About this event
Europe has experienced major waves of refugee immigration, which has led to over a million refugees and asylum seekers across EU countries to date. Children and adults have been equally affected and often placed in marginalised positions by their host communities who often failed to fully value their contributions. This event, which has been organised by the BAAL Multilingualism SIG and hosted by Newcastle University’s School of Education, Communication and Language Sciences, celebrates the linguistic and cultural contributions of refugees, both children and adults, in Europe. It will bring together researchers, practitioners and members of the public interested in current debates about refugee integration in Europe.
10:00 – Welcome by the BAAL Multilingualism SIG Committee
10:10 – Keynote: LADO in the UK: Does it work?. Dr Mohammed Ateek (Birkbeck, University of London)
10:40 – Teaching refugee children in Cyprus: Developing inclusive and multilingual practices. Dr Alexandra Georgiou (University of Nicosia)
Ms Rena Choplarou, Mr Giorgos Stogias (Ministry of Education, Culture, Youth and Sports, Republic of Cyprus)
11:00 – Break
11:10 – Success stories of highly-skilled refugees in Europe. Dr Sara Ganassin, Dr Alina Schartner (Newcastle University)& Dr Stefanie Schneider (The Open University)
11:30 – Q&A. Chair: Dr Judith Reynolds (Cardiff University)
11:50 – Closing remarks
Dr Mohammed Ateek is a Lecturer in Applied Linguistics and TESOL in the Department of Applied Linguistics and Communication at Birkbeck, University of London. Mohammed’s main areas of interest are theories and practice of TESOL, language and migration, and Language Analysis for Determination of Origin (LADO). He also researches the role of language in refugee/migrant education and how it facilitates social cohesion in hostile environments.

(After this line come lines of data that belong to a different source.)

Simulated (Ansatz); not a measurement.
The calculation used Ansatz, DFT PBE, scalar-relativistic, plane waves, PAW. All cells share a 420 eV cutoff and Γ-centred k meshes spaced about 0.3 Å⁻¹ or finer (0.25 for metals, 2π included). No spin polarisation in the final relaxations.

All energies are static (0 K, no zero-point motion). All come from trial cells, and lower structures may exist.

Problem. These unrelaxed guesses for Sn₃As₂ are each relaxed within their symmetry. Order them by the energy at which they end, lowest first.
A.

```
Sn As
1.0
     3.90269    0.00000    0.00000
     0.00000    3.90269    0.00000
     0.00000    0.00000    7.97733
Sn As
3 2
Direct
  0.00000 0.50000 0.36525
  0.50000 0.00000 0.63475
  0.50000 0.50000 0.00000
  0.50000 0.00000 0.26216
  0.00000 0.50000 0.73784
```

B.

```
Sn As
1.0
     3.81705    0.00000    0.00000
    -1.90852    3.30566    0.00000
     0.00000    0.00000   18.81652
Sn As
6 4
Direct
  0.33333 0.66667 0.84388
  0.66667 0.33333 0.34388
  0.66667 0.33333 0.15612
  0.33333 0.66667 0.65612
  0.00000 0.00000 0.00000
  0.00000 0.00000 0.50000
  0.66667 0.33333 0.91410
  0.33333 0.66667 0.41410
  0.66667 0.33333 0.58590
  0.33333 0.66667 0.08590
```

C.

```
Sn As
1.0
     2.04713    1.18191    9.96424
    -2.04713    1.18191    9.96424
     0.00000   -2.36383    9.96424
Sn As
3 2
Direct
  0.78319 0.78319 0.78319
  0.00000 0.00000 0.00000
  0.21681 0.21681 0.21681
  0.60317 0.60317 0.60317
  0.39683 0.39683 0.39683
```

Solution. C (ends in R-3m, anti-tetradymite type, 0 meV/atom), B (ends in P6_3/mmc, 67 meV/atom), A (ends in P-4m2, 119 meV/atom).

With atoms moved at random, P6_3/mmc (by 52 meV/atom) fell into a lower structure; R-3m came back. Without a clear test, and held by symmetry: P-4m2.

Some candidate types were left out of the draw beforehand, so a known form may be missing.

Dr Judith Reynolds is a Lecturer at the Centre for Language and Communication Research, Cardiff University, UK. Her research examines legal advice communication between immigration lawyers and refugee and asylum seeking clients in the UK, engaging with issues of intercultural communication, legal-lay communication, professional and institutional communication, and critical perspectives on multilingual interaction.
Dr Alexandra Georgiou is an Adjunct Lecturer at the Department of Education at the University of Nicosia. Her research focuses on inclusive education and multilingual teaching and learning drawing on sociocultural perspectives. She shows special interest on the ways in which researchers and practitioners create inclusive practices that allow refugee children’s voices to the forefront.
George Stogias studied at the University of Crete and University of Cyprus (Curriculum Studies). He has been working for three decades with children in diverse contexts (e.g. SOS Children’s Villages, Faneromeni Educational Priority Zone, Private and public schools, Summer Camps). He directed dozens of plays with children and adults. His work includes the novel Spring Semester (APOPIRA, 2013), the theatrical Excretions to kill (APOPIRA, 2015) and the collection of short stories The Last Wheel of the Carriage (MELANI, 2018).
Rena Choplarou holds a BA in Primary School Education, University of Crete; a BEd (Hons) from the Faculty of Education, University of Greenwich; a Master of Arts in Cultural Studies from the Institute of Education, a post Ad. Certificate in Theatre Education, from the Central School of Speech and Drama, London. An educator, teacher trainer and author of educational materials, she has been working in schools (public and private sector) and universities in London, Athens and Nicosia since 1996.
Dr Sara Ganassin is a Lecturer in Applied Linguistics and Communication at Newcastle University, UK. Sara teaches and researches in intercultural communication and sociolinguistics, with a particular interest for migrant and refugee communities and heritage language maintenance. Sara has also worked for seven years in the voluntary sector as project coordinator with refugee women and young people
Dr Alina Schartner teaches and researches intercultural communication at Newcastle University, UK. Her research interests focus on internationally mobile individuals and groups, including refugees and international students. She is especially interested in intercultural adjustment and adaptation.
Dr Stefanie Schneider is a Lecturer in Intercultural Communication at the Open University, UK. One of her main research interests lies in intercultural communication in the workplace, and she currently creates short courses in Intercultural Competence in a range of professional settings for the Open Centre for Languages and Cultures.